Deep learning for sequence data

Ch 6 in Deep Learning with Python (DLP) deals with sequence data such as text (sequence of words) and time series.

Text Vectorization

We need to translate texts into numerical tensors for analysis (aka vectorize text). There are 3 ways to do it: one-hot encoding of tokens, one-hot hashing of tokens, and token embedding. Token refers to the unit one can break text into, such as word or character. 

One-hot encoding requires a dictionary of unique tokens, say, words here. Only record 1 where a particular word in the dictionary is used and 0 everywhere else. This is the technique we used in our Ch 3 IMDb example

One-hot hashing is used when the required dictionary is too big. We then hash words into vectors of fixed size, saving memory and allowing online encoding. However, we must keep our hashing space much bigger than the total number of unique tokens being hashed. Otherwise, hash collision can happen and two different words have the same hash. Then computer can’t tell the difference between the two words.

As one-hot encoding and hashing essentially hardcode texts, the resulting vectors are sparse and high-dimensional. On the other hand, word embedding is learnt from data and the resulting vectors are dense and low-dimensional. We can either learn the embedding using data of our own, or use an embedding pre-trained via a different dataset from our own. 

Our plots from the sentiment analysis of IMDb movie reviews indicate a better result when using a pre-trained embedding (see here for details ). However, this certainly doesn’t have to be the case for other projects. 

Recurrent Neural Network (RNN)

The networks we’ve seen up to this point do not keep any state between inputs. They treat each input independently and we call this type of networks feedforward network.

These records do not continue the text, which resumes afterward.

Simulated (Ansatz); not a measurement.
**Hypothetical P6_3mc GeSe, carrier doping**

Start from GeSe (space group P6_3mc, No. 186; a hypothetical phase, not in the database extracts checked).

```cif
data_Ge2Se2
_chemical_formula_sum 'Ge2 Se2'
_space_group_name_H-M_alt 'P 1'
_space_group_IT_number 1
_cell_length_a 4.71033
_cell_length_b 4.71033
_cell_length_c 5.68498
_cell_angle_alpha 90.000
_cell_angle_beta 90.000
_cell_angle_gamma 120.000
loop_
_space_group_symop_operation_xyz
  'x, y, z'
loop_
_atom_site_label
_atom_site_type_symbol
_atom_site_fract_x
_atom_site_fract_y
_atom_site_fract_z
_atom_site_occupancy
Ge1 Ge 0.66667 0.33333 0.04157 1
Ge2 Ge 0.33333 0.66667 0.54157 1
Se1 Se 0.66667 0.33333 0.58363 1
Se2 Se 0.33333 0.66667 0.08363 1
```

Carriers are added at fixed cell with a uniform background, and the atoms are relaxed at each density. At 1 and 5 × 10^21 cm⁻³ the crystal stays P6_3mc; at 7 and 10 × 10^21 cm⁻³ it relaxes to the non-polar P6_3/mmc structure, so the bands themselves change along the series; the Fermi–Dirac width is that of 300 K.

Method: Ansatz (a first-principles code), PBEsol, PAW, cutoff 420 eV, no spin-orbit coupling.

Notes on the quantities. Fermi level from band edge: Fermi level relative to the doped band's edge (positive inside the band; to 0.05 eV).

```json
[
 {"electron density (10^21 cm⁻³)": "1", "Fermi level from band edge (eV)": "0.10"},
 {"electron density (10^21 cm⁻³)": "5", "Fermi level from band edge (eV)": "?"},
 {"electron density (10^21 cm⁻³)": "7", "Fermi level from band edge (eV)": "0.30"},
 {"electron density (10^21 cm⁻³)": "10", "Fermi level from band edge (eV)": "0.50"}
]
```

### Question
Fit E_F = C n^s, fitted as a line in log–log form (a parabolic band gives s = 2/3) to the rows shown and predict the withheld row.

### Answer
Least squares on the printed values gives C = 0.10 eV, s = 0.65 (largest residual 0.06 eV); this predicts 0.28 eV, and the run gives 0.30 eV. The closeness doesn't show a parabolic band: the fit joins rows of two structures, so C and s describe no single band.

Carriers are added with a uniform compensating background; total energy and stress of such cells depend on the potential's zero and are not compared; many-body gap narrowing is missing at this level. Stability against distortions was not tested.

However, when dealing with sequence data, each input is more likely to be correlated with each other. For example, each movie review is a sequence of words. While reading the review, we keep a memory of what words have been used before. Another example here is air temperature every 10 minutes over 8 years in Jena, Germany. The temperature data is a time-series sequence. If the air temperature was high 10 minutes ago, the current temperature is likely to be high as well. 

Therefore, one popular network to analyze sequence data is RNN. Ch 6 introduces 4 types of RNN: Simple RNN, LSTM, GRU, and bidirectional RNN. If a Simple RNN has many layers, it can suffer vanishing gradient problem and become untrainable. LSTM and GRU are the solution to this problem. 

LSTM saves the information and carries it to the next input. GRU is similar and has a faster run time, albeit less powerful. Bidirectional RNN processes a sequence in both directions (e.g., chronologically and anti-chronologically). 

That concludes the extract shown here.